Georgetown University Honors Richard Helms

By Dan Pinck
 
In a superbly-conceived program, titled A Life in Intelligence: A Symposium on Richard Helms, held on April 28, 2008 in Gaston Hall at Georgetown University, the intelligence and diplomatic career of  Richard Helms was noted by nine noteworthy speakers. Each person highlighted some of his contributions to our nation. During his service as Director of Central Intelligence and Ambassador to Iran, Richard Helms played a central role in initiating and managing intelligence operations. He did this with flair, imagination and constancy of purpose. Beyond a doubt, in the academic setting of Georgetown, Mr. Helms deserved the generally solid A that each speaker awarded him.

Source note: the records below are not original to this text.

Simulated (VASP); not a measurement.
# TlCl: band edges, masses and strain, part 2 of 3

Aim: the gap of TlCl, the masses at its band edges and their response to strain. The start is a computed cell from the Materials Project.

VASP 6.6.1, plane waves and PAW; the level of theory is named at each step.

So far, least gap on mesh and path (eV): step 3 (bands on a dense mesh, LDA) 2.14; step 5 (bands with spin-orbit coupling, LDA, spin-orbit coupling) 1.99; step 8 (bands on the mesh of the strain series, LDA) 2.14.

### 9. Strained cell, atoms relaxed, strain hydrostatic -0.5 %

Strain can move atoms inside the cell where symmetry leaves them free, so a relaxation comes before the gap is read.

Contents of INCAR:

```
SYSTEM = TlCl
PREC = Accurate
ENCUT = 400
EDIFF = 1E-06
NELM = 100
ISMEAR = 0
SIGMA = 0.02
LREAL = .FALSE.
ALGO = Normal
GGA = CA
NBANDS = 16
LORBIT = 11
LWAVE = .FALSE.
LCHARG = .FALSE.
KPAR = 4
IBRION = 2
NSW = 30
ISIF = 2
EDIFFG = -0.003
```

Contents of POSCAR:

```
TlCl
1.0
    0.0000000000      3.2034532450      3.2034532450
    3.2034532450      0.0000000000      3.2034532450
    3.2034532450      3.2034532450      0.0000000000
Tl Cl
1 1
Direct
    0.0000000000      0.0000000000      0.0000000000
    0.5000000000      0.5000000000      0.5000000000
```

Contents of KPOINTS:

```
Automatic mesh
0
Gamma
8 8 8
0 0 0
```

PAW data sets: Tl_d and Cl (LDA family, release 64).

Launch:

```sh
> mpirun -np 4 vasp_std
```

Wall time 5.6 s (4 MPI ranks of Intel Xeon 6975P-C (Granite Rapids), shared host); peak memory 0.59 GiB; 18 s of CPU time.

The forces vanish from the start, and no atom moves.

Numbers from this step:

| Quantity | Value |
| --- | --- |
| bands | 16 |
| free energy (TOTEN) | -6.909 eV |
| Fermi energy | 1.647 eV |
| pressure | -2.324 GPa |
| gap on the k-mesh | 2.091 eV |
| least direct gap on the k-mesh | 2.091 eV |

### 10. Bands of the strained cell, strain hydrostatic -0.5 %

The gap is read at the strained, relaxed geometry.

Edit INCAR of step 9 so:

The symposium, moderated by Burton Gerber, a CIA station chief at several hot spots during the Cold War who now teaches at Georgetown, was infused by history that modestly and excitingly melded facts with observations. Most of the speakers worked with Mr. Helms and they knew him and his wife, Cynthia, well. Listening to the speakers, one after another, you soon realized that you were listening to a biography, each person contributing a chapter. Their comments were totally devoid of corn meal mush. I doubt that Mr. Helms would have excised more than a few sentences from the five-hour, living biography. The memories and thoughts of all of the speakers were in imposing condition; and much of what they said was pointed and memorable. I felt as though the speakers were academic progeny of the eminent historian, Edward Hallett Carr. (If you care to pursue this connection, I suggest that you read his book, What Is History?, based on the George Macauley Trevelyan Lectures that he delivered at the University of Cambridge in the winter of 1961.)

You and I have attended many suffocating, cliche-ridden symposia that more often than not have reminded us of what  we have forgotton over the years. We recall that little was said that would have ever caught the interest of Walter Mitty or anyone else who had the slightest experience in any branch of intelligence. From beginning to end, the symposium on Richard Helms captured the wide-awake attention of almost every participant, whose average age was far higher than average. In five hours, I noticed only one person who had nodded off. Six hundred and twenty-five guests were engrossed by the commentaries – minus one guest who slumped in dreamland. That’s remarkable; and no one left until the end of the symposium. Each speaker did his homework.